About-turn by Volterra Cheerleader, who now says “Forget HS2”

While she was Economics Editor at the BBC, Stephanie Flanders said “I’ve found it very difficult to find an economist in favour of HS2”. There were of course some exceptions to this rule; economists who were being paid by Government or local authorities to promote HS2 or to lobby for it.

One of the prime examples of this has been Volterra. For years, ‘Yes to High Speed Rail’ (remember them?) had on their front page that HS2 would create a million jobs, a claim they had got from a Volterra report, which at closer inspection stated HS2 ‘might support’ upto a million jobs, with a very fuzzy justification for this figure. The consultancy was also paid by Nottingham City Council to say the proposed East Midlands station should not be in Derby, but Nottingham, and in a similar vein produced another report saying the Sheffield station should actually be in Sheffield, opposed to Meadowhall.

When the infamous KPMG report was published and slated by independent economists (i.e. ones who had not been paid to offer an opinion) as essentially made up, as they had adjoining seats on the HS2 consultancy gravy train, it was no surprise that Volterra leapt to the defence of KPMG.

Instead of engaging with the specific criticisms of KPMG’s methodology, Volterras Bridget Rosewell decided to dismiss a statistically rigorous approach to estimating economic benefits, and decided off the top of her head that that Crossrail will ‘generate total output returns of around £80bn on an investment of £15bn’ and therefore HS2’s investment of ‘around £40bn’ should, based on analogy like this, generate £200bn in new jobs, incomes, additional commuting to productive centres, taxes, dividends and so on. This was especially odd, because Volterra helped to produce the assessment of the economic benefits of Crossrail, and despite it having been updated several times, even the high-end estimates of the benefits of the project have come nowhere near £80bn.

Incidentally, Rosewell was chair of the audit and risk committee at Network Rail while their debt ballooned to £30,000,000,000, and she formerly chaired the audit committee of the Britannia Building Society which was rescued by the Co-operative Bank. As a reward for all this sterling work, she was appointed by George Osborne as one of his National Infrastructure Commissioners.

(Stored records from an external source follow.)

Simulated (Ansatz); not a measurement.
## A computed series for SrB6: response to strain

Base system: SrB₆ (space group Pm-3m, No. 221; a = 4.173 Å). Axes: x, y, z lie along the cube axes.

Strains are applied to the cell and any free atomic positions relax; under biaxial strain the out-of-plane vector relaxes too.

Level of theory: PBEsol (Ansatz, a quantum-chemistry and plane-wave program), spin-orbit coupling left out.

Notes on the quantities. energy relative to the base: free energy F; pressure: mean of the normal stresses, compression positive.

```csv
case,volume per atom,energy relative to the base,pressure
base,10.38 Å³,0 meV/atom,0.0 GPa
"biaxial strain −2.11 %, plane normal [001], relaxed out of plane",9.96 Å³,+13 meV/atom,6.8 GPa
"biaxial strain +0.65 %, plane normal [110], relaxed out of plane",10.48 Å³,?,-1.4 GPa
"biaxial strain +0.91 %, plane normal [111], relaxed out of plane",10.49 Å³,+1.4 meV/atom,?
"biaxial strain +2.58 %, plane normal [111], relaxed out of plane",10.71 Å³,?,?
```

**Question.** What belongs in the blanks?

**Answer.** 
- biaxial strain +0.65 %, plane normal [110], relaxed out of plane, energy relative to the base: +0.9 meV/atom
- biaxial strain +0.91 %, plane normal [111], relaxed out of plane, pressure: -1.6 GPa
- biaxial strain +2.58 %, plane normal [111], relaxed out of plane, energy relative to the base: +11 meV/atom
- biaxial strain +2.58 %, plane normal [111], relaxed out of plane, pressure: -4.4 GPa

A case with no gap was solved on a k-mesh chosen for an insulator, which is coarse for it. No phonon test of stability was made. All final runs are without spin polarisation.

However, the person at Volterra who has broken ranks is co-founder Paul Ormerod. Rewind three years and he was doing what you’d expect, dismissing the criticisms of HS2 by the National Audit Office, claiming the failures they had highlighted were more to do with the way the DfT operate than HS2 specifically. On the issue of HS2 and the North he said at the time:

The North faces many economic challenges. One of these is that it just does not have enough connections – it is not networked strongly enough with the prosperous and dynamic South. The North needs to generate more exports to London and the South. HS2 makes it more connected, and gives it the dynamic potential to meet this task.”
However, today writing in City AM he has made a complete about face. In a piece headlined “Forget HS2: Only radical education reform will rescue the Northern Powerhouse”, he laments a North-South divide in education, stating:

“The dominance of the London-Cambridge-Oxford golden triangle needs to be challenged. Instead of spending on HS2, the money should go to Northern universities to transform some of them into world class institutions.”

Maybe it’s not just Northern Universities which need to provide better standards of education?